The advantages to this system are numerous:  no back-breaking weeding, no threat of furry predators, limited water usage,  protection from bad weather, no dirt to rinse from vegetables, and the potential for year-round production. But the benefit we value the most is the fact that aquaponics creates a closed-loop system that does not need synthetic chemicals. In fact, the system is more productive without any input at all!  And as we all know, having a smaller ecological footprint is beneficial for us all.

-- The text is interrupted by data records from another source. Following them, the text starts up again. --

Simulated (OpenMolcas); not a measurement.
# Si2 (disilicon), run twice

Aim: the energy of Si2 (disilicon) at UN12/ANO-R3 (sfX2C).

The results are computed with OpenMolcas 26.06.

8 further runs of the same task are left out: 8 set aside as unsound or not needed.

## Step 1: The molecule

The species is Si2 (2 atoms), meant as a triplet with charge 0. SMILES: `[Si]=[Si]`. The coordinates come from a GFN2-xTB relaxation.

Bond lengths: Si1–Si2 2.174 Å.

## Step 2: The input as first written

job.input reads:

Early Morning Harvest’s founder and owner, Jeff Hafner, is no stranger to sustainable agriculture. After farming with his father, Earl Hafner, for seven years, the father-son pair decided to begin transitioning both their farmland and cattle to organic. Now with a few hundred head of certified organic cow-calf pairs and with over 1,000 acres of certified organic crops, Jeff began looking at new and innovative ways to grow vegetables sustainably.

While serving overseas, he met a colleague that was working on his PhD in aquaponics. Although the term was new to him, he was immediately intrigued. In late 2010, he purchased a system from Nelson & Pade, a Wisconsin-based aquaponics research and supply company, and began to convert an old hog building on his farm into a greenhouse.  It wasn’t long before Jeff began hiring a small staff that would help build Early Morning Harvest so he could continue to focus on farming. And now with a grant from Iowa State University, over the next two years, Jeff and his team will research the economic feasibility of aquaponics for other small-scale Iowa farmers who, like Jeff, enjoy trying something new that benefits the environment and local community.

Early Morning Harvest hopes to begin giving tours of the facility in the fall once the system is up and running successfully. Please check back then to schedule your visit! In the meantime, sign up here to find out what we are harvesting in the garden each week. And be sure keep your eyes peeled for when we start harvesting red ripe tomatoes, crisp lettuce, fresh herbs and mouth-watering tilapia from our aquaponics system!

Comments

  1. Hi, I just found out about your aquaponics farm at the iafoodcoop websight when ordering. I am interested in a tour of your farm when you are ready. I am a member of a small group called Transition that is interested in sustainability issues. Please keep me posted and let me know when you are ready to set up tours. There would only be about 5 to 10 people who might show up. I am also interested in buckwheat and did not see that listed as something a person could order from you yet but did see it mentioned earlier. I’m really excited that someone in Iowa is doing this. Good Luck!

    Best Wishes,
    Jan

  2. Ruth KNeile says:

    Very exciting prospects, indeed!

  3. robert danderand says:

    Hi i think its great iowa will still lead the ag business. im applying the same concept in my backyard in sioux city. aquaponics and vertical farming is the future. a brain to pick would be great as no one knows what im talking about.